Search code examples
phpregexrepeatwords

Finding repeated words in PHP without specifying the word itself


I've been thinking about something for a project I want to do, I'm not an advance user and I'm just learning. Do not know if this is possible:

Suppose we have 100 html documents containing many tables and text inside them.

Question one is: is it possible to analyze all this text and find words repeated and count it?.

Yes, It's possible to do with some functions but here's the problem: what if we did not know the words that will gonna find? That is, we would have to tell the code what a word means.

Suppose, for example, that one word would be a union of seven characters, the idea would be to find other similar patterns and mention it. What would be the best way to do this?

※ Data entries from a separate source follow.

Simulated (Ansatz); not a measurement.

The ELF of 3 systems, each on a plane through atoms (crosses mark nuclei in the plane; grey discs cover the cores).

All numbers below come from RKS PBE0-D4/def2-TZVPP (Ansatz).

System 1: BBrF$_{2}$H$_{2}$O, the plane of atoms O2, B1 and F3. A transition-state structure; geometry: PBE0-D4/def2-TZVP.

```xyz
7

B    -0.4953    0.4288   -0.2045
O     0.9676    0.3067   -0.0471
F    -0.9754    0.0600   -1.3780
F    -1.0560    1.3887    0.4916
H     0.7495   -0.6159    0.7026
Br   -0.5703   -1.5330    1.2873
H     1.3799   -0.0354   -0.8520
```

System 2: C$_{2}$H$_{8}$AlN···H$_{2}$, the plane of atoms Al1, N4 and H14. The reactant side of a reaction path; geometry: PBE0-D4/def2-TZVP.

Thank you very much in advance.

Example:

Search: Five characters patterns on the next phrases:

Text one:

"It takes an ocean not to break"

Text two:

"An ocean is a body of saline water"

Result

Takes 1 
Break 1
water 1
Ocean 2

Thanks in advance for your help.


Solution

  • function get_word_counts($phrases) {
       $counts = array();
        foreach ($phrases as $phrase) {
            $words = explode(' ', $phrase);
            foreach ($words as $word) {
              $word = preg_replace("#[^a-zA-Z\-]#", "", $word);
                $counts[$word] += 1;
            }
        }
        return $counts;
    }
    
    $phrases = array("It takes an ocean of water not to break!", "An ocean is a body of saline water, or so I am told.");
    
    $counts = get_word_counts($phrases);
    arsort($counts);
    print_r($counts);
    

    OUTPUT

    Array
    (
        [of] => 2
        [ocean] => 2
        [water] => 2
        [or] => 1
        [saline] => 1
        [body] => 1
        [so] => 1
        [I] => 1
        [told] => 1
        [a] => 1
        [am] => 1
        [An] => 1
        [an] => 1
        [takes] => 1
        [not] => 1
        [to] => 1
        [It] => 1
        [break] => 1
        [is] => 1
    )
    

    EDIT
    Updated to deal with basic punctuation, based on @Jack's comment.